Today one can make a surprisingly attractive and responsive with a couple hundred lines of code. This is really cool; but one should not forget the fact that most of the hard work is being done by the plethora of libraries (JS) and style definitions (CSS) that he (sometimes unconsciously) incorporates into his code.
Content developer networks (CDNs) publicly serve static web resources (e.g. jQuery and Bootstrap libraries) for public use in other web sites. This has multiple advantages:
- Users do not have to download the resources from scratch whenever they visit a new web site, as soon as the resources remain cached in their browsers. (CDN-based resources are often deliberately served with long expiry times, to encompass this requirement.)
- Resources are standardized across web sites, leading to an "unconscious agreement" among different developers regarding usage of external resources.

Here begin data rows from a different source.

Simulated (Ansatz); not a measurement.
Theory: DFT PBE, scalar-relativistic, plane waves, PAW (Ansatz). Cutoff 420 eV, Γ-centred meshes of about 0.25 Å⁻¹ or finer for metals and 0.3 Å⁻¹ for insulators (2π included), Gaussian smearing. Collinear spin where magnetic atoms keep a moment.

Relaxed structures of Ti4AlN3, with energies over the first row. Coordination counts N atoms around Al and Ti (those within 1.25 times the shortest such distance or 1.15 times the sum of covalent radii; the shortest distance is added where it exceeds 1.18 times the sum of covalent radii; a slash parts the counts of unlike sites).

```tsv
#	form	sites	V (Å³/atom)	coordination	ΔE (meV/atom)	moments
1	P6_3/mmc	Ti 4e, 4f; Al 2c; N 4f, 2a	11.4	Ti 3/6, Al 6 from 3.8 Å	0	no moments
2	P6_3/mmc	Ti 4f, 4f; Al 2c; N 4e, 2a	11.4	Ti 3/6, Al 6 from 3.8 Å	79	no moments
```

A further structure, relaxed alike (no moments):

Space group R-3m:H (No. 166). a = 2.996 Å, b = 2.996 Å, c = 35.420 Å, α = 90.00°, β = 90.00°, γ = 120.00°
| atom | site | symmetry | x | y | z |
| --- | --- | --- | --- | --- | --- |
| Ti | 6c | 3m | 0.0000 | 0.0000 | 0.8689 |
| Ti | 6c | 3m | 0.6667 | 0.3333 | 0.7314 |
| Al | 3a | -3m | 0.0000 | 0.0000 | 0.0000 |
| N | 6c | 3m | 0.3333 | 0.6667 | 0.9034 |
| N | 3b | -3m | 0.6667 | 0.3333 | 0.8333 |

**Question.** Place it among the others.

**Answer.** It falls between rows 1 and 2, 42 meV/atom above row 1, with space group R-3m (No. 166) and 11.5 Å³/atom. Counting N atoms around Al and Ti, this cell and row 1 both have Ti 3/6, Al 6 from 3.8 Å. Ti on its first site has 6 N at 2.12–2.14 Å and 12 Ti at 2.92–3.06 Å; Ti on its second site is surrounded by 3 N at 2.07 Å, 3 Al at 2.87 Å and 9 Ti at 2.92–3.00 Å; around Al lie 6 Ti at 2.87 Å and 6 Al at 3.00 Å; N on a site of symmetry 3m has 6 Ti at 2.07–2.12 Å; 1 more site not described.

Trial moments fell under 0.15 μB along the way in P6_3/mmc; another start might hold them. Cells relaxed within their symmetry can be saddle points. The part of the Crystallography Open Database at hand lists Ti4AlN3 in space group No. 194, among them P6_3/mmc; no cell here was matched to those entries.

Unfortunately, many developers have got accustomed to the habit of using their own versions of static web resources, hosted within the respective site domains, rather than including them from CDN sources. This is mainly done in favour of convenience in development, as developers can cut down the bandwidth usage and latency of over-the-wire CDN resource fetches, and stick to the same set of resource versions for all development work.
An even worse approach is observed in many other sites, even some highly recognized ones like some Google Apps domains, where the URL for the same resource is dynamically changed to force a redownload of a fresh copy, regardless of it already being present in the local browser cache. For example, the URI for the resource http://www.example.com/static/style.css may be http://www.example.com/static/style.css?_=xxxxxx where xxxxxx is something like a timestamp, version number or a randomly generated string.
Visiting several such sites results in the browser having to retain multiple copies of the same resource in memory (or disk), despite their content being identical, since it has to honor the possibility that distinct URIs may correspond to distinct content at any time.
Another trick used by websites is the mutation of the URL itself, rather than the query parameters, using hashes and other means. This is typically seen among resource URLs used in sites like Facebook, Google Apps (Groups, Apps Script etc.), LinkedIn and eBay. For example, the URL we demonstrated above may be transformed into http://www.example.com/static/style-xxxxxx.css where xxxxxx may correspond to some alphanumeric string (which may, at times, contain dashes and other symbols as well).
As all the abovementioned malpractices lead to increased latency and bandwidth usage on the user's side, some better design approaches would be to:
- use public CDN resource URLs whenever possible
- avoid using dynamic or parametric URIs (e.g. with timestamps) for supposedly static resources which might get updated less frequently
- set up the expiration headers of your web server properly
While this may be disadvantageous from the developer's side (since page loading would get delayed the moment you switch from local to remote resources), it can be minimized by devising a scheme to use local resources during development, and switching everything to remote on deployment.
HTTP provides techniques like expiration headers (Expires (response), If-Modified-Since (request) etc.) and ETags for propagating updates to client side. Although these can be tricky to master, they can turn out to be quite efficient in terms of cache and bandwidth usage when it comes to static resources.
This is essential for avoiding frequent cache entry expirations resulting in redownloads of the same resource, straining the client (browser) as well as the server.